Artemis BJJ (Bristol Sports Centre), Can Sönmez, Bristol, UK - 19/01/2015
With the knee cut pass, the basic idea is to step between their legs in open guard, with one leg on the outside. Of course, most people aren't going to just let you cut across their leg, so you'll need to get into a solid position to do it. A while back, Dónal showed me a good option for this, which he in turn learned from his instructor.
First off, you want to get a good grip on their legs, to limit their mobility: grabbing the material by their knees tends to be a good option. Next, you want a grip on their collar. If you simply reach for it, you're asking to get triangled. So, being careful to keep your elbows inside their legs, drive your leg forwards into theirs. Keep driving forward until you can safely grip high on their same side collar, pulling them back towards you as much as possible. You want to curl their body, so their shoulders are off the ground. This makes it much harder for them to sweep you.
Drop into a relatively low crouch, legs apart for base. They will probably have a foot on your hip at this point: if they do, your grip will be on the trouser material by their shin. Turn your leg inwards slightly, pressing into their foot. With the grip you have on their trousers, shove their leg down, swinging your own leg backwards, then stepping over their leg. The grip you have on their trousers is important here: you're going to roll your knuckles down so that they are pressing into the shin, straightening your arm. This provides a firm control.
Next, you're going to cut across their thigh (still on the leg you just stuffed with your grip), using your opposite knee. As you do, also be sure to yank them towards that side with your collar grip, again to prevent sweeps. Drop in low, trying to secure an underhook, also keeping your head in tight. To get the underhook, put your elbow on their side, then circle your arm around, rather than diving straight for the underhook. You can also just maintain your grip on their collar.
Either way, it is essential that you have your elbow inside. You don't want them to either be able to bring their arm inside for an underhook, or insert their knee in front of you. If they can manage the knee or the underhook, the pass isn't impossible, but it makes it a lot more difficult to finish.
When you've pinned their leg with your shin, you can switch your grip from their leg to their arm (or even better, just below their elbow) and pull up. To further establish control, you could try shoving your head next to theirs, like in the picture on the right. To finish, you'll slide through over their thigh. To secure your position, walk your hips back before you settle (there is a good Mendes brothers video on this), getting your hips underneath them to shove their legs out of the way. That's when you can then solidify your side control.

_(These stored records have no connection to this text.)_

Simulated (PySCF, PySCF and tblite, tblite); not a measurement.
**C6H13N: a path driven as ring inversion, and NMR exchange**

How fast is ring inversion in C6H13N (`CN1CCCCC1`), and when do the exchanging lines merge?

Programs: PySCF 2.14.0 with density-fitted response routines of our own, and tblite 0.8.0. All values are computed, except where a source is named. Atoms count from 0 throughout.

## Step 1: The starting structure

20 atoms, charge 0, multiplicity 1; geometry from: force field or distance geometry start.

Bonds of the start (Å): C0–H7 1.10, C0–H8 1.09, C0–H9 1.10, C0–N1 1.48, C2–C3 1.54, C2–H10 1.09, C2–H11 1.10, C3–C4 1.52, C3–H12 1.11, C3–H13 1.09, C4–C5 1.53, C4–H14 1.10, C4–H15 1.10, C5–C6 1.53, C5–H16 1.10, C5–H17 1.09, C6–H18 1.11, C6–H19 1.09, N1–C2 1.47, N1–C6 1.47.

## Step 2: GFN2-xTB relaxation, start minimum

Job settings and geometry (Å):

Teaching Notes: I went with the push into their ankle for this pass, using the 'v' of your finger and thumb, rather than the knuckle-down grip. As ever, the stuff to emphasise is blocking their knee coming through and maintaining pressure. This should be handy for when I come to teach half guard next month, as I can cover knee shield passes then.
A people were having trouble going diagonally, I think because I mentioned about driving forward with the knee to get a grip. That meant some people were driving that knee all the way into the stomach or further, making it harder to cut across. Probably not something that would happen much outside of drilling, but worth keeping in mind: I don't want to over-emphasise driving the knee in, if it is affecting the knee cut finish (having said that, it's of course not a bad thing to get that knee deep, it just lends itself to a different pass).
There are still a few people who don't have a gi, meaning that grip is not going to be as useful for them. I saw Saulo doing a grip around the hip instead on BJJ Library, so that might be an option. I need to have a play with it myself, as I like that collar grip, but the hip grip looks interesting. Also a good way to give your fingers a rest, as techniques like the 'pin the legs' bullfighter pass variation can be hard on your grips.